Many software companies have user group meetings at which users make suggestions for improvement. Microsoft has taken this concept one step further, inviting major oil and service companies to join an alliance to change the way business is done in the upstream oil and gas industry.

The initiative, called the Microsoft Upstream Reference Architecture (MURA), was announced in June of 2010 with 12 partners. By February of 2011 it had mushroomed to 29 partners. “In those few months we have made some key progress in terms of partners, industry uptake, customer engagement, tangible results, and collateral assets,” said Paul Nguyen, industry technology strategist, Worldwide Oil & Gas Industry for Microsoft.

MURA is not meant to be a software release. Rather, it is an alliance based on give-and-take between Microsoft and the MURA partners to identify IT issues and enable solutions. Software companies have learned the hard way that prescriptive solutions rarely address the right problems. Ali Ferling, managing director, Worldwide Oil & Gas Industry Group for Microsoft, said a survey of top-level industry managers asked what types of companies are best positioned to help them with their IT issues. “Their answer was, ‘Nobody can help us. We have to do it ourselves.’” So MURA has evolved as a roadmap for a new IT infrastructure.
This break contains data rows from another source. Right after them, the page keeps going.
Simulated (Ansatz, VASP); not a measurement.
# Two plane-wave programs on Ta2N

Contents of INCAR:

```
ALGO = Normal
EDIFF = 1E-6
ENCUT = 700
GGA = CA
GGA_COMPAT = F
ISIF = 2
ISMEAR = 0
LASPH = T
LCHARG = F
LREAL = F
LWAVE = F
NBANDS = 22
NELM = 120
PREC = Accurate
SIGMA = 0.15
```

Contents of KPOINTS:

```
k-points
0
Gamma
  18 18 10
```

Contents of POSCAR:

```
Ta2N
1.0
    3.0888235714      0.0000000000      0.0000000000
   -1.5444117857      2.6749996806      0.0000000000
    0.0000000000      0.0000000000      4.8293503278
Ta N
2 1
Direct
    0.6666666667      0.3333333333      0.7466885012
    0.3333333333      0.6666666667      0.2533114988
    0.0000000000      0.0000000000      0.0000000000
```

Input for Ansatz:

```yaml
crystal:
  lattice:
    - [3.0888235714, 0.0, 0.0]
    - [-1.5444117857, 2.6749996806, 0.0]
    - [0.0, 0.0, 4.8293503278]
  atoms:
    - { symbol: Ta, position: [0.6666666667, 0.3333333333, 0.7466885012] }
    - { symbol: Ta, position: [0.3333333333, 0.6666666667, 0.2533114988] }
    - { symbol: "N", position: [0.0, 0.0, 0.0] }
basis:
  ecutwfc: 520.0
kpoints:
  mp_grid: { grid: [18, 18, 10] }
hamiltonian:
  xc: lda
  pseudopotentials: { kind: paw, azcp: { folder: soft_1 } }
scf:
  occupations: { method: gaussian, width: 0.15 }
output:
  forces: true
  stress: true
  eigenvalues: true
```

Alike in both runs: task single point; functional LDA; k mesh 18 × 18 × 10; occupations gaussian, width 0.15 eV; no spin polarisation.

“We’re looking at the key aspects in terms of adoption and trying to make this real and pragmatic,” Nguyen said. “We looked at various business areas and the services to E&P business processes. At the same time, we looked at what’s out there today and what problems our customers are trying to solve, their touch points.

“By identifying those touch points, we can focus on the immediate needs of the industry.”

According to a 2010 Microsoft and Accenture study, information overload in the form of siloed, redundant, and unstructured data often hinders proactive operations and collaboration. (Images courtesy of Microsoft)

Business drivers

The oil and gas industry is overwhelmed with data due to the abundance of sensors. Data are gathered from the exploration phase through the producing life of a field, and the systems in place for analyzing those data are often not up to the task. And while asset teams have replaced silos in most companies, the IT infrastructure has not always kept pace.

A white paper about MURA identifies several drivers for a more efficient architecture:

  • Delivering more with less. Companies must be able to deliver more throughput with fewer resources, and geologists, geophysicists, and engineers must be able to spend more time doing domain-focused work;
  • Integrated views. Workers need a way to view all data for a particular situation;
  • Easily accessible key performance indicators. Ideally, managers should be able to see, on a single screen, a portfolio of current opportunities, which are ready to drill, what rigs are available, and prospect peer reviews. They can then focus their time on underperforming assets or teams;
  • Plug-and play technology. This would enable companies to incorporate new software applications without having to overhaul their entire system. It would reduce the constraints on IT, give companies access to best-of-breed solutions, and reduce the time needed to deploy new solutions; and
  • Integration of structured and unstructured data. Structured data come from industry-specific applications, while unstructured data can take the form of a Word document, e-mail, or voice mail. This requirement addresses the fact that much of the information needed to manage upstream projects is unstructured.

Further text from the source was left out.